Life in the Present: Chris Robinson and his Brotherhood create one day at a time

Former Black Crowes singer Chris Robinson had, not secretly, been in a problematic relationship with the band that made him famous for some time. In the final couple of years leading up to the group’s disbanding, he began collecting some songs and formulating ideas for what his next steps in the musical world might bring.

He thought back to the very beginning, on what shaped his love for music and performing from the start. It all went back to his time as a purely local musician, playing for the love of music alone.

“My infinite wisdom came up with, in a sense, walking away from everything that has made me successful in music,” Robinson said. “The second part of that idea as I looked around — because I had attempted said exodus in an early project that didn’t work — was like, ‘How do I make this work without being too simple about it?’”

What he landed on was putting together a California-based band, a collection of local musicians who could easily practice together and perform throughout the area, from a logistical standpoint.

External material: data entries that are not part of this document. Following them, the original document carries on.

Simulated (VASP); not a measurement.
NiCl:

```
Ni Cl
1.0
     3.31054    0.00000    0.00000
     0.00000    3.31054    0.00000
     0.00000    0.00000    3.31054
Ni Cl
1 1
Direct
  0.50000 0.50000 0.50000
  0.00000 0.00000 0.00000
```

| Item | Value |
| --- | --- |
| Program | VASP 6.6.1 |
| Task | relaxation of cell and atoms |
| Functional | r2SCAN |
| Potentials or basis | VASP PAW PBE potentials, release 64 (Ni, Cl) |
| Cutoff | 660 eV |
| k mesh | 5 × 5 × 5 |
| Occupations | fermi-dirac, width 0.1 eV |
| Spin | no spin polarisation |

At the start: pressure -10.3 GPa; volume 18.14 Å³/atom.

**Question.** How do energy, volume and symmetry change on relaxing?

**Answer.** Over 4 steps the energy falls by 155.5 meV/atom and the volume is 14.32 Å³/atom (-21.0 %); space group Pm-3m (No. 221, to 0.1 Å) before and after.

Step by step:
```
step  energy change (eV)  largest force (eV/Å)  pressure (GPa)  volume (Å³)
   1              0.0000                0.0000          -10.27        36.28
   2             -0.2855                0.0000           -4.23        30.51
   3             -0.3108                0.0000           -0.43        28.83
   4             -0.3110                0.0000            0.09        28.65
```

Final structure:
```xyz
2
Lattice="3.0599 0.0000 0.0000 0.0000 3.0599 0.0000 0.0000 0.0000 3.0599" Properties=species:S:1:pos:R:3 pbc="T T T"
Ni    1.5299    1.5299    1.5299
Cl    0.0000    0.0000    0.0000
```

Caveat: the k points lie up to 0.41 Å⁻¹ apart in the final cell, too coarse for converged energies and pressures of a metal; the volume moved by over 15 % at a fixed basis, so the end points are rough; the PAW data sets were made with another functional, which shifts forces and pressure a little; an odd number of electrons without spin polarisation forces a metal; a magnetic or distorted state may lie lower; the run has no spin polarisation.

“I get together a group of guys,” Robinson said. “We all live in the same town. We can rehearse here, and we can get it together. Then my idea was for all of us to jump in a van, just us, and do nine weeks of residencies and work out this new batch of tunes I was working on and see if we become a band.”

That nine weeks saw almost 14,000 miles bouncing from city to city in California, the band rapidly making a name for itself. But what the group was unwilling to do was follow any sort of conventional path on its journey to playing the music the members truly felt and believed in. Ditching the traditional path of making a demo to striking a record deal and going on tour has opened their door to creative freedom.

“A real working rock band lives tour to tour,” Robinson said. “Part of the freedom (is) from not having some business jerk from some label come in and say, ‘Hey, I don’t like that bridge.’ It’s like, ‘Who asked you? I don’t like your shoes. You still picked them out and bought them.’ If you’re going to have investors, you have to listen to them. Our only investment is our love of music.”

That freedom really shines in The Chris Robinson Brotherhood’s fourth and latest studio album, Barefoot In the Head, a record that was almost completely written and recorded in just two weeks.

“In the Barefoot record, the main difference would be that no one had heard any of the compositions before we got there,” Robinson said. “I had a couple of pieces and we had jammed the first chorus at sound check. But we truly wrote, arranged and recorded 11 new songs in 14 days, and that includes a song that wasn’t on the record. I think the idea of being in the present helps this band on our level communicate.”

Robinson acknowledged the world as increasingly materialistic and precarious. As such, what holds the band and its music together, and potentially even humanity itself, is the group’s ability to do just that — live in the present, with something that means more than typical societal expectations.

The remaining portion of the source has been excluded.